While I’m unsure about the kB-sized entry (they seem to increasing in frequency so insights are welcome!), my current understanding is that ~500 B downloads are HTTP HEAD requests from lftp. The earliest example I’ve found goes back to “2012-10-17” (RStudio’s download logs only go back to “2012-10-01”.). I’ve also noticed that, unlike the above example, “small” downloads aren’t always paired with “complete” downloads.

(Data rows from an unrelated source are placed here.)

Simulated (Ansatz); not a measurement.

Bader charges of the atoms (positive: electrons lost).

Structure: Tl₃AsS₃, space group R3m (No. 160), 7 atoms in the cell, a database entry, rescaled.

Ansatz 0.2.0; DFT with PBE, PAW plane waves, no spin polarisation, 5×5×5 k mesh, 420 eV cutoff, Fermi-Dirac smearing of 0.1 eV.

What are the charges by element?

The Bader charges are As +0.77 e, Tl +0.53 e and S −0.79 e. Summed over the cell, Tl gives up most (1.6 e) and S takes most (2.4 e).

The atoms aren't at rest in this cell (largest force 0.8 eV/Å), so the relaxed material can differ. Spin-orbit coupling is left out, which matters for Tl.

To get a sense of their frequency, I look back to October 2019 and focus on ~500 B downloads. In aggregate, these downloads account for approximately 2% of the total. While this seems modest (if 2.5 million downloads could be modest),3 I’d argue that there’s actually something lurking underneath. A closer look reveals that the difference between the total and filtered (without ~500 B entries) counts is greatest on the five Wednesdays.
To see what's going on, I switch the unit of observation from download counts to the number of unique packages:
Doing so, we see that on Wednesdays (+3 additional days) the total number of unique packages downloaded tops 17,000. This is significant because it exceeds the 15,000+ active packages on CRAN (go here for the latest count). The only way to hit 17,000+ would be to include some, if not all, of the 2,000+ inactive packages. Based on this, I’d say that on those peak days virtually, if not literally, all CRAN packages (both active and inactive) were downloaded.4
Past versions
This actually understates what’s going on. It’s not just that all packages are being downloaded but that all versions of all packages are being regularly and repeatedly download. It’s these efforts, rather than downloads done for reasons of compatibility, research, or reproducibility (including the use of Docker) that lead me to argue that there’s an overrepresentation of prior versions.
As an example, see the first eight entries for cholera
from the October 22, 2019 log:
packageLog(packages = "cholera", date = "2019-10-22")[1:8, ] date time size package version country ip_id 1 2019-10-22 04:17:09 4158481 cholera 0.7.0 US 110912 2 2019-10-22 08:00:56 3797773 cholera 0.2.1 CH 24085 3 2019-10-22 08:01:06 4109048 cholera 0.3.0 UA 10526 4 2019-10-22 08:01:28 3764845 cholera 0.5.1 RU 7828 5 2019-10-22 08:01:33 4284606 cholera 0.6.5 RU 27794 6 2019-10-22 08:01:39 4275828 cholera 0.6.0 DE 6214 7 2019-10-22 08:01:43 4285678 cholera 0.4.0 RU 5721 8 2019-10-22 08:01:46 3766511 cholera 0.5.0 RU 15119
These eight entries record the download of eight different versions of cholera
. A little digging with packageRank::packageHistory()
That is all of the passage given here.